>Request labels for training data points which have maximal value of information.
I can see many ways this can be extremely manipulative. If you request a series of training data points who’s likely result, once the human answers them, is the conclusion “the human wants me to lobotomise them into a brainless drugged pleasure maximiser and never change them again”, then your request have maximal value of information. Therefore if such a series of training data points exist, the AI will be motivated to find them—and hence manipulate the human.
If you request a series of training data points who’s likely result, once the human answers them
If you already know how the human is going to answer, then it’s not high value of information to ask. “If you can anticipate in advance updating your belief in a particular direction, then you should just go ahead and update now. Once you know your destination, you are already there.”

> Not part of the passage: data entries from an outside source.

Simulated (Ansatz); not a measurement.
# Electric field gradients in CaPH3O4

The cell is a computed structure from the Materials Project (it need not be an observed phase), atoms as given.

Suppose it is high value of information for the AI to ask whether we’d like to be lobotomized drugged pleasure maximizers. In that case, it’s a perfectly reasonable thing for the AI to ask: We would like for the AI to request clarification if it places significant probability mass on the possibility that we assign loads of utility to being lobotomized drugged pleasure maximizers! The key question is whether the AI would optimize for asking this question in a manipulative way—a way designed to change our answers. An AI might do this is if it’s able to anticipate the manipulative effects of its questions. Luckily, making it so the AI doesn’t anticipate the manipulative effects of its questions appears to be technically straightforward: If the scorekeeper operates by conservation of expected evidence, it can never believe any sequence of questions will modify the score of any particular scenario on average.
There are 3 cases here:
The AI assigns a very low probability to us desiring lobotomy. In this case, there is no problem: We don’t actually want lobotomy, and it would be very low value of information to ask about lobotomy (because the chance of a “hit”, where we say yes to lobotomy and the AI learns it can achieve lots of utility by giving us lobotomy, is quite low from the AI’s perspective).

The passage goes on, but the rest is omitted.